There's no pleasing all the people all the time. While carefully avoiding any probing of the possibility that the Monetary Policy Committee has been split over its decision to raise interest rates for a fifth time last month, Eddie George managed to demonstrate yesterday that setting rates is a matter of judgement over which reasonable people can and do disagree.

He was handed the opportunity when questioned by the Treasury Committee about the forecast for growth and inflation in Gordon Brown's Green Budget this week. The Chancellor is more optimistic than the Bank about growth next year but less optimistic about inflation and clearly feels there is enough momentum in the economy to encourage the Bank to hoist the cost of borrowing again in the new year. Mr George had no trouble agreeing forthrightly with this analysis.

The MPs, however, had already grilled the Bank's witnesses about whether the last rate rise was a move too far.

Did it not ignore the suffering of exporters under the burden of the strong pound? Had the Monetary Policy Committee not been split about the decision because some thought the economy had already slowed enough for inflation to be on target two years or so ahead?

It could not have been made clearer that setting interest rates is not an exact science.

As MPC member Willem Buiter put it, interest rates work on inflation "gradually and imprecisely" by making it more expensive for businesses and households to borrow, and by damping external demand through a stronger pound.

This is a useful lesson for the Bank to spell out. The new arrangements, whereby rates are set by an independent committee, will quite often lead to splits and disagreements - if they are doing their job properly.

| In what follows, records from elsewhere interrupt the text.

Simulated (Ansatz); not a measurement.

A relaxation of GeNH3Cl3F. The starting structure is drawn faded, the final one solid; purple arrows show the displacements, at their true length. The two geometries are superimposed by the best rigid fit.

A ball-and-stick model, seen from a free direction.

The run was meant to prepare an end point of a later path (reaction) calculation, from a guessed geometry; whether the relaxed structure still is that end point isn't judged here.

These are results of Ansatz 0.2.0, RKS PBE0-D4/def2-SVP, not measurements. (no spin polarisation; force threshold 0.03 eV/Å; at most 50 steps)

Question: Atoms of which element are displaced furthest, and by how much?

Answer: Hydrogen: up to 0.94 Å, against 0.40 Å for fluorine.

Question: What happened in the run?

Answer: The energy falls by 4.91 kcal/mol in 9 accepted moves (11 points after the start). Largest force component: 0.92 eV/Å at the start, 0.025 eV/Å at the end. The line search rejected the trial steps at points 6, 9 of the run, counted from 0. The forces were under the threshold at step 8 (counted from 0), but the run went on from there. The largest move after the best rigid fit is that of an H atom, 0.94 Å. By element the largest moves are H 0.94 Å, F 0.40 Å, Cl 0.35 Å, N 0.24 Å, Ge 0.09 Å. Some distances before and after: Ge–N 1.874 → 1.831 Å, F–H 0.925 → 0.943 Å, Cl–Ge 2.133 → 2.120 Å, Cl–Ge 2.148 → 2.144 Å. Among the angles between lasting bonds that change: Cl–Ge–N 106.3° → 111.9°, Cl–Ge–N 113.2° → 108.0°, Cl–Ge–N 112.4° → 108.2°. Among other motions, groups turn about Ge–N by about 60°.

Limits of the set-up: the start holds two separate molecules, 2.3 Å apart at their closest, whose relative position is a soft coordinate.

If rates were far from where they needed to be, it would be easy for reasonable people to agree what to do. It is if they have got it almost right that they will disagree on the next move.

No doubt there will be much excitement when we get from minutes of the MPC meeting the first hard proof of a divergence of opinion. But remember: it is a sign the system is working well, not that it is failing. After all, Mr George and Gordon Brown certainly seem to differ.